This is not to say the approach is not useful or sensible. As a general concept (expounded more succinctly and less dogmatically than in this book), I rather like it. However, by steering clear of anything challenging, which might show up the strengths and weaknesses of the approach, he removes a certain amount of criticality, and also fails to demonstrate the tricks of industrial-strength real-world usage. It's a sales pamphlet.
So: the test-driven development approach. I only have a few years of development experience, but that won't stop my punditry. The general approach is pretty much what you get if you combine unit testing, incremental development and common sense. However, it doesn't seem to work well with the usual bugbears of automated testing. Network servers and I/O-performing systems are going to have problems, although this can be hacked around by creating faked stubs for the lowest-level I/O primitives. Not that the book discusses this in any detail. On the other hand, TDD is about minimising the fear of having broken code, and while pretty much everything else can be made in baby-steps, switching between stubs and real I/O is going to be a huge jump. What happens if your code breaks switching between the modes? Things like testing graphics rendering algorithms would also be painful. And as for properly testing multi-threaded code? Oh well.

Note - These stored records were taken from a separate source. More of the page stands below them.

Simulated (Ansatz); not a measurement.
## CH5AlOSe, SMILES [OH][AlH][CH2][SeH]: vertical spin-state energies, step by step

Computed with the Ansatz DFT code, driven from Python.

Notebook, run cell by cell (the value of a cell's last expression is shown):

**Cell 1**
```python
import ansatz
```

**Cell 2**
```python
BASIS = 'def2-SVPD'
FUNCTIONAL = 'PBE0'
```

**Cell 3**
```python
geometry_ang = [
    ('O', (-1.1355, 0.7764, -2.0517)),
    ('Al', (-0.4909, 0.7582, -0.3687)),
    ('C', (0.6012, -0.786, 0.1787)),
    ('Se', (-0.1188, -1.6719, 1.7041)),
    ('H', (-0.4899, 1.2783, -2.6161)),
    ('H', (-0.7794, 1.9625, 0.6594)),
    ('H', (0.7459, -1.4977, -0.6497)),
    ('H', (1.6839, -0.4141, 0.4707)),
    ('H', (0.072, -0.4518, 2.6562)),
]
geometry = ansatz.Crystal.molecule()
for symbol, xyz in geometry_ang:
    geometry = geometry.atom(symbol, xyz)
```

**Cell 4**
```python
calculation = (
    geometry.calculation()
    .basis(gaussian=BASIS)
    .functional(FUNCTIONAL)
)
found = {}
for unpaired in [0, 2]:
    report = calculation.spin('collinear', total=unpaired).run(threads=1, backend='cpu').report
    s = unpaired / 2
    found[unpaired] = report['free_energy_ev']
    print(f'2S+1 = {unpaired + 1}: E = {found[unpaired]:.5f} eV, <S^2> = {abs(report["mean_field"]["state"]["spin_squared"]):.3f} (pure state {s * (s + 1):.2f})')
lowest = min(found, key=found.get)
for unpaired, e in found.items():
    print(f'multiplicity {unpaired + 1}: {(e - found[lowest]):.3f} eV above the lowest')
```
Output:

So, ignoring the problems associated with automatic testing, there are other issues. In TDD, you pretend to be stupid. You're forever making small changes and checking they work. Each small change pushes you towards a full working program. It's basically hill-climbing. However, this is disingenuous, as you're probably thinking ahead, planning where your steps will go, but while you're performing these steps you're hiding the plans from yourself. And if you're not doing this, you're going to hit local maxima, and going to spend lots of time undoing your sub-optimal approach. This is rather brought home by the notes in the book about how much the example program's derivation was rewritten in order to produce a really clean looking example of TDD. So, the example lies about how straightforward development is, even when practised by its foremost proponent, and the time spent on what is basically a very simple piece of code rockets up. I know it's all about the presentation, but the whole thing feels painfully contrived and moronically simplistic.
Furthermore, the given approach feels a bit like voodoo. Why create a test your code fails on, and then write code that makes the test pass, in that order? The given reason is that apparently you'll never write the test if you write the code first. Apparently you can be disciplined enough to follow the procedures in this book, but only if they're fed to you in a given order. My guess is that this order is chosen to make it feel more controversial and cutting-edge. Beck says you can choose your own step size when cycling through the TDD approach. For me, I find it a lot easier to write code until I feel there's a chance it might not work, add tests for all the latest code, and then run the tests. It seems rather more difficult to me to plan your step size through writing tests first.
Another thing that worries me is that the focus on incremental change is unlikely to lead to global optimisations. It's a technique for implementing simple things safely. I'm sure you can implement difficult things through small-stepped TDD, but it'll be a party trick of knowing at the start the code you want to end up with, and showing how you can write it incrementally, with tests.
Other things I find odd are the lack of emphasis on automatic tools beyond the test framework. I like coverage testers to make sure my test code is doing a decent amount of testing (yes, I know that braindead use of coverage tools is basically useless, but let's assume you're using them sensibly). Presumably there is a good source control approach to use with TDD. When writing code, I like to leave greppable 'FIXME' notes on any code that's even slightly incomplete, so that it should be impossible to leave any feature partially incomplete (which appears to me to be a real danger when doing TDD: fake something up, forget about it, and fail to write a test that shows up this shortcoming). These are the kinds of topics I find the book falls short on.
To an extent, a dozen page chapter towards the end raises and discusses a few questions about the technique. To a degree, this rescues the book, but it feels like too little, too late. It's not terribly challenging.
On the whole, I like the approach. However, I think a concise, critical and genuinely thoughtful document on the subject would be most useful. This is not it.